Rattlesnakes? Them's nothin'.
It's open house weekend in Marfa, Texas. Over the next few days the Chinati and Judd Foundations will welcome hundreds of art world city-slickers into far West Texas. With that in mind...

On my first visit to the Chinati Foundation, I was talking with one of the interns about Donald Judd's 15 untitled works in concrete. You know the piece: It's the series of square, open-ended boxes that point the way south, down Highway 67, and toward the Chinati Mountains. The young man told me that a few weeks before, an antelope or a deer had given birth in one of the boxes.
"No..." I said, vaguely disbelieving. Then I felt bad about questioning the guy and I tried to turn my faux pas into a joke. "Did you see it? I mean, does that often happen during the 10 o'clock tour?"
He laughed, mostly politely, and tossed his head at the forms. "No. I'm the one who had to clean it up."
Visiting Chinati back in August - yes, I like Marfa best when it's empty - I thought of that story and that birth. As I was applying sunblock in anticipation of the morning tour, I saw about 10 deer a ways off in the distance. The concrete forms were to my left, the deer were down a road to my right. To my urban eye, they all looked to be solidly middle-aged. I wondered if one of them had been born in a Judd.
I've been to Chinati a few times now and I'm over the unlikelihood of the place. I think that just like any works of art, you have to get past the shock of awe, you have to settle in before you can begin to consider the work. When I'm walking around Chinati, I don't worry about the rattlesnakes anymore, and if that isn't comfort I don't know what is.
What Donald Judd did in Marfa sure isn't earth art or land art. His installations in Marfa make no attempt to measure themselves against geologic time - the walls around his downtown residential complex, The Block, are made out of mud, which ensures that they won't stand more than a few decades worth of thunderstorms - and none of the installations at Chinati try to stand up to geography created over the epochs the way Sun Tunnels does, or the way Lightning Field does.
But Judd's Chinati pieces sure do exist within nature. The way the morning light races horizontally across the open desert before glancing off of Judd's 100 untitled aluminum pieces is nothing like the way 75 watts hit a Judd in a white cube. The desert light lifts the pieces, turns them into something of a wispy solid. Same with the way the light in the evening hits the untitled concrete forms. The low, late light seems to infuse the grey concrete with the dried-out yellows of the tall grass around it. Judd's hard edges, those thousands of right angles, exist better in nature than 90 degrees seems like they should. Who knew minimalism could be landscape art?

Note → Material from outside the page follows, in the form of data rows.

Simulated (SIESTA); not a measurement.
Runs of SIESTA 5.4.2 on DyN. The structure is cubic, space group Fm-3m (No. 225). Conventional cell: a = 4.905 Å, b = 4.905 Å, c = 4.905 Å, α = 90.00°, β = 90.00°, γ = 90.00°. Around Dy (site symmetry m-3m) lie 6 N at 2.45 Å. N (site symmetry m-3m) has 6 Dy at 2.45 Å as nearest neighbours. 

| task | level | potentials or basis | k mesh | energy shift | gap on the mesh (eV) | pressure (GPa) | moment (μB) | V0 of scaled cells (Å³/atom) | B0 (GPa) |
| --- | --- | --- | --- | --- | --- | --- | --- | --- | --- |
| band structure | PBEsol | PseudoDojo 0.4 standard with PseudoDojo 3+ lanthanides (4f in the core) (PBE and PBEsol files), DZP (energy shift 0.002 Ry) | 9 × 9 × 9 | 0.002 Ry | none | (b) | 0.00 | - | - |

Well, actually, a lot of minimalists did. Robert Irwin's scrims make us think about how we see light. Anne Truitt's plinths are infused with the strange colors and with the unusual geography of Maryland's marshy Eastern Shore.
Before I make my next trip to Chinati I'm going to re-read Edward Abbey's Desert Solitaire. I'm going to find some books on the geologic history of west Texas, and some about its flora and fauna. I've seen how Judd & Co. exist within nature. Next I want to know about how nature exists with them.